Volvo Cars, the premium car maker, has received almost 80,000 orders for the new award-winning XC40 small SUV and is expanding production in Europe and China in order to meet demand. The XC40 was named European Car of the Year in March. It is Volvo’s first model in the fast-growing premium compact SUV segment, where is competes against the BMW X1, Jaguar E-Pace, Audi Q3 and Mercedes-Benz GLA.
The XC40 and its sibling compact models are crucial to Volvo’s plan to increase its global sales to 800,000 vehicles by 2020 from more than 571,000 last year.
Production will be expanded at its Ghent manufacturing plant and Volvo Cars will add XC40 production capacity at its Luqiao plant in China in the first half of next year, underlining the popularity of this year’s European Car of the Year.
In addition, the company has also announced today that it will capitalise on the popularity of its new smaller models with the introduction of new models on its Compact Modular Architecture (CMA), replacing the current V40.

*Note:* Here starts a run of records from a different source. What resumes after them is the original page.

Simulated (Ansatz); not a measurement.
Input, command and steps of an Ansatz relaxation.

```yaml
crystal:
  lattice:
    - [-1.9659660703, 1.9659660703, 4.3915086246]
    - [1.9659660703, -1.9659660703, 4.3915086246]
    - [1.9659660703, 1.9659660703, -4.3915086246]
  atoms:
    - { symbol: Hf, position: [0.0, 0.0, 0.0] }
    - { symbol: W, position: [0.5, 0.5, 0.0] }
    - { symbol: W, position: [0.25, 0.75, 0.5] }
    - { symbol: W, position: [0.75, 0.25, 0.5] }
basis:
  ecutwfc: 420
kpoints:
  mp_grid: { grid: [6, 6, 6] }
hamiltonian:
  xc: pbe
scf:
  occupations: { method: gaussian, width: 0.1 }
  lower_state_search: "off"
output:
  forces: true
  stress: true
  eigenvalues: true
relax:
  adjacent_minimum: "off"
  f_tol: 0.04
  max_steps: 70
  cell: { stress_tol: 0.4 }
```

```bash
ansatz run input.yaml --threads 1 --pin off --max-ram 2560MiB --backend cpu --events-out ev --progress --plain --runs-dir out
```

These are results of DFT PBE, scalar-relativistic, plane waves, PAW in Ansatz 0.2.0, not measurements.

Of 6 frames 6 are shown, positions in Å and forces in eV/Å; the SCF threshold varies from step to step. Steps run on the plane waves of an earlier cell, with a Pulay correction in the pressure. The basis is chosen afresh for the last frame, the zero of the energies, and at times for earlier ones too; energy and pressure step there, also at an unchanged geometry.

“The XC40’s success has surpassed even our highest expectations,” said Håkan Samuelsson, president and CEO of Volvo Cars. “The small SUV segment is the fastest-growing segment in the industry now, and with these additional CMA-based models we expect to benefit further from that growth.”
The coming new models based on CMA will include fully electric vehicles and will be sold globally in all major regions. More product details will be disclosed at a later stage.
The XC40 was launched in late 2017 to global acclaim and was the first ever Volvo to win European Car of the Year in March of this year.
The new XC40 is the first model on Volvo Cars’ new CMA vehicle architecture. Co-developed with Geely Holding, CMA provides Volvo Cars with the necessary economies of scale for this segment.
In March, Volvo Cars announced it will produce cars for its new sister brand Lynk & Co at the Ghent plant. Like the XC40, the first Lynk & Co model is based on CMA.